Re: UTF-8 code in HTML

From: Markus Scherer (markus.scherer@jtcsv.com)
Date: Tue Apr 11 2000 - 21:48:13 EDT


Jonathan,

you seem to underestimate HTML and long-existing browsers.
HTML can have a meta tag near the beginning of the file that emulates what the HTTP stream should carry, like
<meta http-equiv="Content-Type" content="text/html; charset=utf-8">

Any application that reads HTML only needs to look at the first couple hundred bytes (at worst) to distinguish between one of the following:
- based on ASCII
- UTF-16BE
- UTF-16LE

This can be done by searching for byte sequences that would match "<html" or similar in either of the above.

From there, it can read the <meta> tag and then read the entire file with the correct encoding.

Many applications actually use the Unicode signature byte sequence (ef bb bf for UTF-8, fe ff for UTF-16BE, ff fe for UTF-16LE) additionally or alternatively to detect Unicode.

This makes HTML files self-describing. The scenario that you describe works. Same for XML, even better, because the first few characters are precisely specified, and the encoding comes earlier and in a deterministic place.

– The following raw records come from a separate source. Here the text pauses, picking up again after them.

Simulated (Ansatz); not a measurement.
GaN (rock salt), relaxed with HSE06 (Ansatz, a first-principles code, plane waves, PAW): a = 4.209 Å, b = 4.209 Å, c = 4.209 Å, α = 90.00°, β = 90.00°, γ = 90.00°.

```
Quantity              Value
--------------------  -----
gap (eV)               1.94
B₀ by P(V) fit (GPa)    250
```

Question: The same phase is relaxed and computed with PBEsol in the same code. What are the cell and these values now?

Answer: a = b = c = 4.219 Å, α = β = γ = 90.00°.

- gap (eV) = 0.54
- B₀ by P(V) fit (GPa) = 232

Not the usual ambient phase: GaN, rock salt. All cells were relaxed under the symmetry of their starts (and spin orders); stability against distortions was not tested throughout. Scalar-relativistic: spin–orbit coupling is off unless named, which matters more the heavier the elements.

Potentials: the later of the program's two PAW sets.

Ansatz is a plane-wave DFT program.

This is simple and works. Of course, a server should have the data provided by the page author and serve it before it sends a page. If the author does not set the charset, then the server could follow the above process or not send the charset, I suppose.

The document character set is indeed Unicode, as you point out. However, the default charset or encoding is not (for HTML), it is Latin-1. These are two different animals.

For ASCII files, most applications rely just on the signature byte sequence to detect the Unicode encoding, or default to whatever is common on the platform if there is no Unicode signature.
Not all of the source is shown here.